A federal judge has denied Duke Energy’s motions to dismiss or delay a lawsuit over coal ash contamination filed by environmental advocates.
U.S. District Judge Loretta Biggs said the advocates’ lawsuit, which focuses on Duke’s Buck power plant near Salisbury, should continue in part because of slow enforcement by state regulators.
Federal law bars so-called citizen suits unless state regulators are not “diligently prosecuting” their own cases against environmental violators.
The state Department of Environmental Quality, as it is now known, sued Duke over groundwater contamination and illegal seeps from coal ash dams at Buck in 2013.
The next year, the Yadkin Riverkeeper and Waterkeeper Alliance filed its own lawsuit against Duke on different grounds.
Duke asked Biggs to dismiss the advocates’ case, arguing DEQ was already aggressively policing the utility. Advocates, in contrast, maintain the department has collaborated with Duke to avoid heavy penalties.
Biggs disagreed with Duke, noting that after two years DEQ had yet to conduct depositions in its case or a pretrial exchange of records, and had asked a judge to put on hold its own lawsuits against the company.

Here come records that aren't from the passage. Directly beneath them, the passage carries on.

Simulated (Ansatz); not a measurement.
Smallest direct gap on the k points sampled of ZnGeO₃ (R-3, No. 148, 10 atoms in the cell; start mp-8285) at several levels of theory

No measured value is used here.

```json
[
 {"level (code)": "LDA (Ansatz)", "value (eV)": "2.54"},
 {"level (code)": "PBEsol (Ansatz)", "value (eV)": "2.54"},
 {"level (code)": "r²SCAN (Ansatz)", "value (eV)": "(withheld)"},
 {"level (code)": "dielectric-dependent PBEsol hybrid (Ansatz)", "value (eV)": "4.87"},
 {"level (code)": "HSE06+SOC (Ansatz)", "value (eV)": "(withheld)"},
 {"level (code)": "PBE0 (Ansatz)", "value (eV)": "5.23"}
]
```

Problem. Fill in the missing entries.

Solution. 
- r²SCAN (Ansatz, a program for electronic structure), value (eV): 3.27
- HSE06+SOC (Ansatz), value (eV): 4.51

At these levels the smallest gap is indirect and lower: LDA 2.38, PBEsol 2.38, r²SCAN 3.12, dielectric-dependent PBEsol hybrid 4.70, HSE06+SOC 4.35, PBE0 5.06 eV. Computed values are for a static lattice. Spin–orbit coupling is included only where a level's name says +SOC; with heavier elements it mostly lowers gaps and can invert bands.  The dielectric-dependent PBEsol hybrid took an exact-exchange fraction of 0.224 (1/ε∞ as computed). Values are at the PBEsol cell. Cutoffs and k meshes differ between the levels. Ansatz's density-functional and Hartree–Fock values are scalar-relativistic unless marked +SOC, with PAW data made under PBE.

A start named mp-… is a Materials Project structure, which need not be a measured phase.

Duke and DEQ agreed last month to a $7 million settlement of state groundwater contamination claims involving all 14 of its North Carolina coal-fired power plants. Advocates have asked that that settlement be set aside.
(State regulators’) prosecution does not inspire confidence that its state court action will move expeditiously to a final resolution.
U.S. District Judge Loretta Biggs
The judge also denied Duke’s second argument that the advocates’ case should be delayed until state officials rate the risks of Duke’s ash ponds and the state lawsuits are resolved.
Delaying the advocates’ lawsuit, Biggs wrote, could hurt local waters from a continued flow of pollutants and hurt local residents who rely on groundwater. More than 80 families who live near Buck have received state don’t-drink advisories because of contaminated wells, although the source of pollution is unclear.
DEQ’s “prosecution does not inspire confidence that its state court action will move expeditiously to a final resolution,” Biggs wrote.
“We are pleased by the recognition that the Clean Water Act protects the Yadkin from groundwater contaminated by these unlined coal ash lagoons and from the potential catastrophic failure of the old, leaking dams that hold them back from the river,” Yadkin Riverkeeper Will Scott said.
Despite “frivolous lawsuits,” DEQ claimed credit for being the first North Carolina administration to address coal ash.
“The claim that we have not been diligent is not only incorrect, it is an affront to the dedicated DEQ employees who are working to expedite the cleanup and closure of coal ash facilities,” general counsel Sam Hayes said in a statement.
Duke spokeswoman Paige Sheehan questioned why citizen lawsuits over Buck and several other Duke power plants are continuing after Duke has proposed excavating 20 of its 32 ash ponds in North Carolina. All 32 have to be closed by 2029 under state law.
“Our focus is on clearing up these continuing legal matters so we can focus on closing our ash basins in a way that is safe for people and the environment,” she said.
This article was amended Oct. 22 to clarify that federal law bars citizen suits unless state regulators are not “diligently prosecuting” their own cases against environmental violators.